Xref: utzoo comp.unix.programmer:1540 comp.lang.perl:4856 comp.std.internat:830
Path: utzoo!utgpu!news-server.csri.toronto.edu!rpi!usc!cs.utexas.edu!sun-barr!newstop!sun!amdcad!dgcad!dg-rtp!chutney!eliot
From: eliot@chutney.rtp.dg.com (Topher Eliot)
Newsgroups: comp.unix.programmer,comp.lang.perl,comp.std.internat
Subject: Re: Tools for manipulating message catalogs
Message-ID: <1991Apr10.122642.3991@dg-rtp.dg.com>
Date: 10 Apr 91 12:26:42 GMT
References: <1991Apr7.190119.24825@motcad.portal.com> <1991Apr8.191035.13836@alphalpha.com>
Sender: usenet@dg-rtp.dg.com (Usenet Administration)
Reply-To: eliot@dg-rtp.dg.com
Organization: Data General Corporation, Research Triangle Park, NC
Lines: 72

On more than one occasion I have seen references to tools that accept as
input a message catalog that contains symbolic names (rather than numbers) 
for the messages, and produce as output new message catalogs containing
numbers (or perhaps compiled message catalogs) and .h files containing the
appropriate #define lines mapping the symbolic names to the numbers. I am
here to argue that these are a Bad Thing.

At first glance, they seem great.  Who wants to keep track of a bunch of small
integers, when they can use symbolic identifiers instead?  I mean, we figured
that out back when the first assembler was written.

The problem is the context in which such a tool is being used.  One of the 
main points of symbolic names (especially #defined "constants") is that they
allow one to change the numeric value of the "constant" without having to
edit all the source files.  Thus, for example, one could add a new message
to the middle of a message catalog, rebuild everything, and it would all be
in sync.  Or so it would appear.

But what's the point of message catalogs?  The point is that you don't just
have one, you have lots, in all different languages.  Creating new versions
of those translated catalogs is NOT just a matter of rebuilding.  They have
to be sent off to translators, and then reincorporated into the product
distribution after being translated.  They may arrive at different times
(getting something translated into French can probably be done locally;
Serbo-Croation is more of a challenge).  Depending on how you distribute them
to customers, they may or may not arrive in sync with the new executable
code.  Customers may or may not load all the new message catalogs.  On and on.
All in all, keeping message catalogs synchronized with programs that use
them is a real bitch.

The moral of this is that ONE SHOULDN'T DO THINGS THAT REQUIRE MAINTAINING
SYNCHRONIZATION BETWEEN THE APPLICATION AND THE MESSAGE CATALOG, like
inserting a new message into the middle of an existing message catalog.
One should only add new messages to the end of a catalog.  If a message is
no longer required, it's place should be filled with a zero-length message
(or just not be used, depending on whether you are using AT&T or Xopen message
facilities).  That slot (message number) should not be re-used for a different
message.

Given these guidelines, the usefulness of the tool I described above is much
less than one might initially think.  In fact, I argue that such a tool tempts
one to break the guidelines, or perhaps I should say makes it easy to break
the guidelines without realizing that one has done so.  Without the tool,
one writes the message number right into the application program, and leaves
that value there forever.  Which is exactly what one should do.  Presumably
if one types in the wrong number, this error will be discovered early on in
testing.  (You do, after all, test each possible message usage, don't you? :-)
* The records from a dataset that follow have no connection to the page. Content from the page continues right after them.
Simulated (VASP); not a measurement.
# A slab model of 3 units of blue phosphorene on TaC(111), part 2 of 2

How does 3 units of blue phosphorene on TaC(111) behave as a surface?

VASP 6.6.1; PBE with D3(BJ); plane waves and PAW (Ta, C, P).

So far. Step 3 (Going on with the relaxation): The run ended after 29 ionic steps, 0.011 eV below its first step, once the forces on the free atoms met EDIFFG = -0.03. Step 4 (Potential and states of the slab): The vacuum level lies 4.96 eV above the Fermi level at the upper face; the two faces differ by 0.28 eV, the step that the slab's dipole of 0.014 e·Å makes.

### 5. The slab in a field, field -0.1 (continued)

To reiterate:  when one is writing an application, every time one creates a
new message, it should be added to the message catalog, a message number should
be created for it, that message number should be hard-coded into the
application source code, and then it should stay that way until doomsday.
You should never WANT automatic numbering of your messages.

Some people may point out that using symbolic identifiers for messages allows
a reader of the source code to figure out easily what the message is, rather
than having to flip back and forth through a message catalog.  I would counter
that the source code is supposed to have a compiled-in default message
anyway, to cover those occasions when the message catalog is for some reason
unavailable.  Given the default message, a symbolic message identifier
doesn't add much.

Whew.  And so early in the morning, too.

Have I made my point clear?  Would anyone care to point out flaws in my logic?
Does anyone still think that a tool to create a .h file out of a message
catalog is useful?

-- 
Topher Eliot                           Data General DG/UX Internationalization
(919) 248-6371        62 T. W. Alexander Dr., Research Triangle Park, NC 27709
eliot@dg-rtp.dg.com                           {backbone}!mcnc!rti!dg-rtp!eliot
Obviously, I speak for myself, not for DG.